Daily Thought for: 17th April

JONATHAN—HIS LINKS WITH SAUL AND DAVID

1 Samuel 14. 1-16, 23, 43; 18. 1-4; 20. 41-42; 31. 1-2, 8

Admirable though Jonathan appears in his manner of life, there are still actions on his part that serve to raise questions. Jonathan is shown as a man striving to be loyal to two persons in opposition, and so having to cope with all the consequences of ‘split allegiance’. The Lord’s words are unequivocal, ‘No man can serve two masters’, Matt. 6. 24. Imagine the utter impossibility of the task when the two ‘masters’ stand in direct opposition to each other, and where there is murderous intent in the heart of one towards the other. It was so with Saul and David, and it was to the task of endeavouring to serve them both that Jonathan pledged himself—the aim was commendable, but the result was entirely predictable. A review of all his efforts would indicate that, to some extent, he failed both parties. His tragic death on Mount Gilboa promotes speculation as to what might have been had he stood solely, and openly, in David’s camp. 

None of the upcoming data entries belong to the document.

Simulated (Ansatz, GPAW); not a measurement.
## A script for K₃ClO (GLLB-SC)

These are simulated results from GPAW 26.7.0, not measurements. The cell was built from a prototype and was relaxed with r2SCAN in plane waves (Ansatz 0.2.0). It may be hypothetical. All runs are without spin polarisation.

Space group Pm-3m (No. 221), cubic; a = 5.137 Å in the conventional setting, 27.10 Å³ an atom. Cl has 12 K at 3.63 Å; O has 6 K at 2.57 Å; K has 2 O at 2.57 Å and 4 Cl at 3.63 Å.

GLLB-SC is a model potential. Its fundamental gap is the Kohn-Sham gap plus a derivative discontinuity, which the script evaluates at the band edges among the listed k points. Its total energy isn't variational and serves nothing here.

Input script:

Jonathan’s links with Saul were based on blood relationship. His love for Saul was a filial love, and this would have promoted a dutiful obedience to his father’s wishes, and furtherance of his father’s interests. It could be argued that Jonathan’s loyalty to his father was in keeping with his integrity of character. Again, his actions towards Saul might be regarded as his fulfilment of the fifth commandment, to ‘honour thy father’, Exod. 20. 12. 

But there are laws that are superior to those which issued from Sinai through Moses, notably the law of love. This was made obvious by the Lord when, in love, He performed miracles of healing on the Sabbath, so offending the Jew’s interpretation of the Mosaic law. The Lord also gave indication that there are degrees of preference in love and that, although others may figure in our lives and lay claim to our love, He must always be preferred above them, Matt. 10. 34-37. 

Where love in its most exalted form is discovered, it must be given preeminence and this should have applied to Jonathan in his love for David. He would profess his love for David, demonstrate his love for David, prove his love for David, and even enter into an eternal covenant of love with David. Alas, in the end it was his divided love that cost him everything.